A great posting I read via the del.ico.us postings of cbastura. It is all about enterprise blogging. In the presentation of Michael Angeles working at Bell Labatories’, Lucent Technologies, you will get a great overview of inside information on the experiments at Lucent in incorporating weblogs as communciation and information management tool. But what is most important in the success? Michael Angeles’ ideas:

“I reiterated my belief that a healthy ecology depends on the freedom for individuals to express their needs. That is to say, I think that the urge to blog should be self-motivated and that when someone publishes because they feel the need to, they are more likely to sustain that publishing as long as the need exists. Self-motivation is ownership of the process. Requiring people to blog doesn’t make sense. I can’t believe that the process will be honest, conversational and open if the need doesn’t arise organically.

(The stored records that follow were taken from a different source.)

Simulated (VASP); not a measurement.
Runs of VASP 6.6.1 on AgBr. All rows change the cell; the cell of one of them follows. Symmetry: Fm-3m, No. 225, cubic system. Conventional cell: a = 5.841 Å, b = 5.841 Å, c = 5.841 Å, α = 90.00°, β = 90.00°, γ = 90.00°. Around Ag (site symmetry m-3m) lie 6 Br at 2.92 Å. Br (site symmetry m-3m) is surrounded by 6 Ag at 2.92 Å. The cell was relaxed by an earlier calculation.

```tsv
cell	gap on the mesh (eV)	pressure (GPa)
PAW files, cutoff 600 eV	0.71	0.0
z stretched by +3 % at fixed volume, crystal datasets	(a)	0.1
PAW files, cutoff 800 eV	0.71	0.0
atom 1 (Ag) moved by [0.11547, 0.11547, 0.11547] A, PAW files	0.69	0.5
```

At KM sessions I’ve been to, I’ve heard vendors suggest that motivation is the factor that will drive KM software success. To that point, the vendor suggested incentivising contribution by matching with monetary rewards. I think this is entirely wrong. One of the reasons we see weblogs having some success at being used for information and knowledge management today is because it represents the opposite view — one that suggests that motivation to publish and share knowledge should be an individual matter and should be owned and controlled by the individual rather than mandated from above. Weblogs and wikis are a grassroots revolution, not a idea cooked up by management.”

KM stands for Knowledge Management. And again the bottom-up approach is seen as crucial.